A Qualified Trust is defined as one: (i) that is organized under and governed by the laws of the U.S. or one of its states; and (ii) the trust instrument of which requires that at least one trustee is a U.S. individual or U.S. corporation. A beneficiary’s interest in a Qualified Trust is not subject to the Exit Tax in the manner described above, but is instead subject to an alternative regime that establishes on the day before expatriation a “Deferred Tax Account” within the Qualified Trust and then taxes distributions to the Covered Expatriate from the Qualified Trust at the highest income tax rate applicable to estates and trusts. The initial balance of the Deferred Tax Account is an amount equal to the Exit Tax that would have been imposed on the allocable expatriation gain with respect to the trust interest if such interest was not an interest in a Qualified Trust. The balance in the Deferred Tax Account is increased for interest calculated at the rate for underpayment of tax. The balance in the Deferred Tax Account is reduced by the taxes imposed on a distribution. The tax on distributions is limited to the balance in the Deferred Tax Account immediately prior to a distribution. All distributions to the Covered Expatriate are subject to this tax even though the distributions may be out of currently generated U.S. source income that is also subject to withholding tax under section 1441. Any balance in the Deferred Tax Account is to be paid by the trustees of such trust if: (i) the trust ceases to be a Qualified Trust; (ii) the Covered Expatriate disposes of his interest in the Qualified Trust; or (iii) the Covered Expatriate dies. The proposal provides equity rules in the Tax Code, presumably intended to override state statutes governing the administration of trusts, that allow a trust beneficiary to recover from the Covered Expatriate any taxes borne by such beneficiary as a result of the payment by the trustees of the balance of the Deferred Tax Account.
Beneficial interests held by Covered Expatriates in all other trusts are treated as a separate share of such trust. On the day prior to expatriation, the assets of such fictitious separate share trust are treated as sold at their fair market value, distributed to the Covered Expatriate, and in turn such assets are treated as re-contributed to such fictitious separate share trust. The Exit Tax applies to any income, gain, or loss of the individual arising from the fictitious distribution from the fictitious separate share trust.
A Covered Expatriate’s beneficial interest in a trust is based upon all relevant facts and circumstances including the terms of the trust instrument and any letter of wishes or similar document, historical patterns of trust distributions, and the existence of and functions performed by a trust protector or similar advisor. Non-vested interests in trusts are to be determined by assuming the maximum exercise of discretion in favor of a Covered Expatriate beneficiary and the occurrence of all contingencies in favor of such beneficiary.
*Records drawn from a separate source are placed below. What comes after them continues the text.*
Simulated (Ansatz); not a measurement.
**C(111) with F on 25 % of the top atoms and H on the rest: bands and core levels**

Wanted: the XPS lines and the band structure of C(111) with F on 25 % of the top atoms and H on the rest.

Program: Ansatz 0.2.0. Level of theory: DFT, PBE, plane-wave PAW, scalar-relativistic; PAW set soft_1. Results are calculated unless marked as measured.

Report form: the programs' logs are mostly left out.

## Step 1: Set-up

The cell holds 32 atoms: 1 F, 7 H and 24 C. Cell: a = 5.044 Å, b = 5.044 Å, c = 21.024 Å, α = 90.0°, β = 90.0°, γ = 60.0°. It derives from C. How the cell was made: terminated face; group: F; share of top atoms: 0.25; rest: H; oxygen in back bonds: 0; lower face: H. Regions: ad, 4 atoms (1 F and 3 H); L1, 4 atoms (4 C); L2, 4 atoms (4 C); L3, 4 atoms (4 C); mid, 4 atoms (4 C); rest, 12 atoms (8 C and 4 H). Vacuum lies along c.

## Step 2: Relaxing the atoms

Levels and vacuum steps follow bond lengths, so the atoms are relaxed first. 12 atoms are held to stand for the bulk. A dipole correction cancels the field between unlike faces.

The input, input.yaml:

Definitions in the Proposal
Covered Expatriate – Means an Expatriate (see definition below) who meets the Income Tax Test or the Net Worth Test (see Current Law above). Exceptions are provided for individuals who: (i) became at birth a citizen of another country, continue to be a citizen of such other country at the expatriation date, are taxed as a resident of such other country, and have not been resident in the U.S. for more than 8 taxable years during the 15-taxable year period ending with the taxable year during which expatriation occurs; or (ii) expatriate before attaining age 18½ and have not been resident in the U.S. for more than 5 taxable years before expatriation.
Expatriate – Means: (i) any U.S. citizen who relinquishes his U.S. citizenship; and (ii) any long-term resident of the U.S. (see definition below) who ceases to be a lawful permanent resident of the U.S. (i.e., a “green card holder”), or commences to be treated as a resident of another country under the provisions of a tax treaty between the U.S. and such other country and who does not waive the benefits of such treaty.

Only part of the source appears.